By the end of 1990, Galluzzi had finished the prototype. But Ducati, he says, “told us, ‘Thanks, but we don’t need it now.’ We were supposed to get some pictures taken and that was it.” For the moment, it appeared that the Monster was on hold. It would not be for long. “I convinced Castiglioni to bring the bike to Ducati during a big importers’ meeting. That was the first time we presented it.” At the end of the meeting, Castiglioni told the importers that he had one more thing to show them, and that if they liked it, maybe Ducati would consider building it. The response to the Monster was, Galluzzi recalls, overwhelming.
Ducati, recognizing a good thing, was then ready to push ahead with production. “But we had a lot of work to do,” recalls Galluzzi. “When we started, we didn’t know if the bike would go very far, so we used only existing parts. The frame was pure 851. We thought we could change the subframe to make it work, but that was all we did at the time. Many details were unresolved, and the bike would change quite a lot from the first mockup through prototypes and into production.”

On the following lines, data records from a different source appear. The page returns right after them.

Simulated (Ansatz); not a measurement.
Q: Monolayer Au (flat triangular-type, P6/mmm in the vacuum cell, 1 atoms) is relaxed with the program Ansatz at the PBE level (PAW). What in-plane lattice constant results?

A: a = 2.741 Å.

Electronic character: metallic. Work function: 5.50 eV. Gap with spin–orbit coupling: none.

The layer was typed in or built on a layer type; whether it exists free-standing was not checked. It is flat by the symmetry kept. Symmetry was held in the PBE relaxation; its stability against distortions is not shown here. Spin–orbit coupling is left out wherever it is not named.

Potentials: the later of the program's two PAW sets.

Galluzzi was more than just the Monster’s original designer, he was the protector of the essential concept. “We had lots of discussions,” he says. “The engineers had different ideas, and I had to convince them to stay with the main concept. But it wasn’t that difficult. I think anyone who saw the prototype Monster understood what it meant without having to be told.”
In Galluzzi’s mind, a motorcycle with minimal bodywork needs to have precisely the right bodywork to pull it off. “But, you know,” he says, “I didn’t really do a lot of different sketches for the Monster. What we made just seemed right. We tried for some nice detail, like the raised edge around the fuel filler, but tried very hard just to keep it simple.”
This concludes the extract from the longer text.